Over the past year, several other mysterious cases of kidnappings—allegedly conducted by Egypt’s secret police—have been documented. It led one NGO last month to claim that the government was continuing to “terrorize” activists using a sinister campaign of abductions.
The No to Military Trials group, an organization that has worked to highlight the cases of Egyptians who were arrested under martial law following the downfall of Hosni Mubarak, cited a “growing number of cases” where political activists have been abducted, imprisoned, and subject to “physical and psychological abuse” by their jailors.
“It reminds us of the methods of intimidation used by State Security under Mubarak’s rule,” the group said in a statement.
In the wake of Mubarak’s ouster last year, officials announced that the State Security Investigations (SSI)—the widely loathed institution that for years was responsible for torturing activists and regime opponents—would be disbanded.
It was replaced by a new body, renamed National Security, which the government announced would now focus on national security and drug trafficking.
Yet according to Ragia Omran, a lawyer from the Cairo-based Hisham Mubarak Law Center, aside from a few cosmetic patch-ups, very little has changed.

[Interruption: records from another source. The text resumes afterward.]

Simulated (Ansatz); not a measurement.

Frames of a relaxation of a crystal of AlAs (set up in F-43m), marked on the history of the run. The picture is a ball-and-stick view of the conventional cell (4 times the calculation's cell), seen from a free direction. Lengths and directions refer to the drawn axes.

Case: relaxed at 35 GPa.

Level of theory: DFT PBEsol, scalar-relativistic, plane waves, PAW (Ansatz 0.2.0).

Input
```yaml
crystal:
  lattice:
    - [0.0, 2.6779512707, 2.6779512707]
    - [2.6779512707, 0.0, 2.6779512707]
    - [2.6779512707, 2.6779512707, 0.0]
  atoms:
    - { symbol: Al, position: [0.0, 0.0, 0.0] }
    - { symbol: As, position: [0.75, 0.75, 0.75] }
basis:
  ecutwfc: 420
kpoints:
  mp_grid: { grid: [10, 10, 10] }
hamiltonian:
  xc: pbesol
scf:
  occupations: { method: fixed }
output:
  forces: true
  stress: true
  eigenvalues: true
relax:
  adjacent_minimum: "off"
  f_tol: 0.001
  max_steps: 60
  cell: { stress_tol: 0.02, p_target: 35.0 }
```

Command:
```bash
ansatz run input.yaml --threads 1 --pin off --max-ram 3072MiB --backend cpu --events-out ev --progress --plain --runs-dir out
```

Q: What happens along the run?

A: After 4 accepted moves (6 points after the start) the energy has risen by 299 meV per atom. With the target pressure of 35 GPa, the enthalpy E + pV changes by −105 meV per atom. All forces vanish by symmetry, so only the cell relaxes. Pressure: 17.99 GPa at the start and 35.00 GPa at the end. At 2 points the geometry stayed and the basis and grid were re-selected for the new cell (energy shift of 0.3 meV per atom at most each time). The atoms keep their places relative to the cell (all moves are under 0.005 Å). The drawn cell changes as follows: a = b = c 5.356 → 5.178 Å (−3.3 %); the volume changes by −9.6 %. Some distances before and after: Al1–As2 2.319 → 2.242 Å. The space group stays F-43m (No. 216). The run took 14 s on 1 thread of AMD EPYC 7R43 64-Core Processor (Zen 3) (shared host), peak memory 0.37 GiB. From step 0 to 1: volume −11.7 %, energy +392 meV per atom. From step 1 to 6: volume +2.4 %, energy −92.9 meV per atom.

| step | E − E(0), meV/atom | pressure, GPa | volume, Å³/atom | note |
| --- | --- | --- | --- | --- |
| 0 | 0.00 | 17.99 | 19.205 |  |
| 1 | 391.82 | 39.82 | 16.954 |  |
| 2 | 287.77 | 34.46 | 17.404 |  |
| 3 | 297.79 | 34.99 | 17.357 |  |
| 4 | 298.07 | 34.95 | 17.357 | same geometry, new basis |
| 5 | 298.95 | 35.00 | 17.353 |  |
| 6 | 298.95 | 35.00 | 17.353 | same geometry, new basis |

“There have been announcements from the governments that have been in place since February last year,” she said. “They talked about restructuring and getting rid of the top officers. But nothing has changed. The way they treat citizens is still inhuman.”
Bahey el-Din Hassan, director of the Cairo Institute for Human Rights Studies, agreed. “Of course they are still working,” he said. “But they are keeping a low profile.”
In a meeting last month with former Interior Minister Mohamed Ibrahim, Hassan submitted a memo calling for reform of the security services. “State Security should not spy on the Egyptian people,” he told The Daily Beast.
In addition to the kidnappings, large numbers of people have “disappeared” over the past year.
According to a recently launched campaign group called Hanlayhom, which means “we will find them” in Arabic, around 1,200 people have vanished without a trace since the fall of Mubarak. Many were arrested by the military during anti-government demonstrations, while others simply disappeared with no explanation.
In one instance, a 15-year-old boy reappeared earlier this month after spending several months inside a military prison. His family had heard nothing about him since he went missing.
In another heart-breaking case, a young man called Mohamed Sadiq went missing during the early stages of the Egyptian uprising. His mother tried calling his mobile for weeks, but could not get through to anyone, according to the campaign group.
Eventually, after two months, a soldier picked up. He said he had found Sadiq’s phone deep in the desert close to the location of a military base. He had no idea where the woman’s son was.
There is little direct evidence linking remnants of Egypt’s State Security with the disappearances. Indeed, the hundreds of cases took place during a time when the military was involved in many crackdowns on demonstrations and implicated in a number of high-profile examples of torture and brutality.
According to Karim Medhat Annarah, a researcher on security sector reform for the Egyptian Initiative for Personal Rights, State Security began to take a lower profile during the transitional period in which the Supreme Council of the Armed Forces (SCAF) held sway. Many of its responsibilities were subsequently pawned off onto the military. “Their work is not very visible anymore,” he said.
Instead, the most serious obstacle to reform comes not from the National Security forces, he suggested, but from the police.
“They were in charge of day to day policing, crime prevention, and crime fighting,” he said. “In terms of the abuses they carried out, it was much higher than State Security.”
He argued that the police force was in need of root and branch reform, beginning with a change in mentality at Egypt’s police academy, and extending to reining in officer powers and instituting pay raises to prevent corruption.
Hassan, of the Cairo Institute for Human Rights Studies, meanwhile suggested that the best way to reform the security services was to establish an oversight committee comprised of judges and human-rights workers.
Yet reform will not be easy. According to Nermine Yosri from Hanlayhom, politicians are wary of resurrecting Egypt’s revolutionary ghosts. “Nobody cares about the missing people cases,” she said. “The political parties, government, and some NGOs don’t care. We’re working alone.”
Annarah said that for many in power, the issue simply isn’t a priority. “We don’t have the key allies in government who believe now is the time to hold people accountable.”
Nevertheless, he held out hope that some form of justice would eventually prevail. “A couple of months ago people would never have expected that Field Marshal Hussein Tantawi would be deposed,” he said. “You never know when we might have a breakthrough in accountability.”
An earlier version of this article stated that Bahey el-Din met with Interior Minister Ahmed Gamal. El-Din met with former Interior Minister Mohamed Ibrahim.